Live Review: James Blake


James Blake Review – The Forum 19th July 2019

Words by Hayley Foster

It was impossible not to be a ‘Mile High’ on euphoria standing watching James Blake perform on the stage of The Forum, a venue that so aesthetically complements the work of many producers. The first time playing in Melbourne on a cold July Friday night, Blake’s Splendour in The Grass sideshow was an epic taste of what crowds at the festival would experience on the Sunday night in the North Byron Parklands amphitheatre.


James Blake is instantly recognisable. His digital manipulation and sonorous quality carries far and wide, reaching out towards myself and fellow spectators further back in the room. Usually I find a sweet spot up the front but in this instance I was situated a few steps above the packed crowd. ‘Assume Form’, the first song to be played, drew everyone in and the tone of the evening was set.


Having first seen James Blake back in 2016 from the top of the hill at his third Splendour In The Grass, this performance was everything I had hoped for and more. It was intimate, precise and the set list was perfection. A generous balance of his 4 critically acclaimed albums, Blake clearly showed why he is one of the most influential musicians of this era. Judging from the singing of the crowd back to Blake, many would agree that this was a fair representation of his discography. Standouts were ‘Retrograde’, ‘Where’s The Catch’ featuring an absent Andre 3000 and ‘The Wilhelm Scream’, a track that was written by Blake’s late father, James Litherland. That particular moment felt even more personable and delicate.

Delicate moments sat comfortably between the more epic electronic and percussion led tracks. ‘Love Me In Whatever Way’, ‘Are You In Love?’ and ‘Can’t Believe The Way We Flow’ flowed one into the other with hues of purple and green amplifying an overwhelming atmosphere. There were murmurs about how well the songs would translate from the records to a live performance. Knowing his creative decisions, however, when it comes to musical dialogue Blake is fluent. Pulsating basses and harmonies heightened the reverberation of the venue really bringing the experience right into the heart.

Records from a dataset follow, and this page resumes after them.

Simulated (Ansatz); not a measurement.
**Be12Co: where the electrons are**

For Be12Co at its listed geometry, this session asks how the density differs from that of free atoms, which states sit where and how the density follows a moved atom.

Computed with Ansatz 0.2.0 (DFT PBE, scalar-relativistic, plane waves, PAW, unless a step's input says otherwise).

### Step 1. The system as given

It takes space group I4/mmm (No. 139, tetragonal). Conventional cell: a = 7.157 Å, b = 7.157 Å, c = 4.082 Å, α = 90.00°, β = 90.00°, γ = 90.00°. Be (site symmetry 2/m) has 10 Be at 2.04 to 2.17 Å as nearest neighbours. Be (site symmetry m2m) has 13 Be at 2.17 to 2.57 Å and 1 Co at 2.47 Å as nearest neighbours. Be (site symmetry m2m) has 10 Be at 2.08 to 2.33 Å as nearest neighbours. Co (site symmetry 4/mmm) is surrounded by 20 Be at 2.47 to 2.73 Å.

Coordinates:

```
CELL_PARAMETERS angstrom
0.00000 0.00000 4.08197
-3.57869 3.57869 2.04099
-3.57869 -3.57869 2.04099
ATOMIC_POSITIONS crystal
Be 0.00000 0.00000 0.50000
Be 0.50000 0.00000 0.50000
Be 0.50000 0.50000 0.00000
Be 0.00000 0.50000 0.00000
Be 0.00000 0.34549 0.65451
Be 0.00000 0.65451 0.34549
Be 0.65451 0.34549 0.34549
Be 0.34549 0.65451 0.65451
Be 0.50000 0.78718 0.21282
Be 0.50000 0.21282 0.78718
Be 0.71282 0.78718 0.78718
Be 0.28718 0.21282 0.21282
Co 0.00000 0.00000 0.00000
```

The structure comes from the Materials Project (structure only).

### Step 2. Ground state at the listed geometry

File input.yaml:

James Blake spoke briefly to the crowd between songs, at one point describing Airhead (his support act) as an astronaut for playing the modular synth, which in his words “it’s basically a nightmare”. It definitely did not sound like one.

The crowd was so invested in his performance that for the final two songs, ‘Don’t Miss It’ and a cover of Joni Mitchell’s ‘A Case Of You’, everyone shushed one another. We all hung off each and every word and note played. It is no surprise that the revolutionary UK producer announced a second show at The Forum after selling out the first show in 24 hours. Blake has the ability to suspend crowds into the noise that sweep and siren above our heads.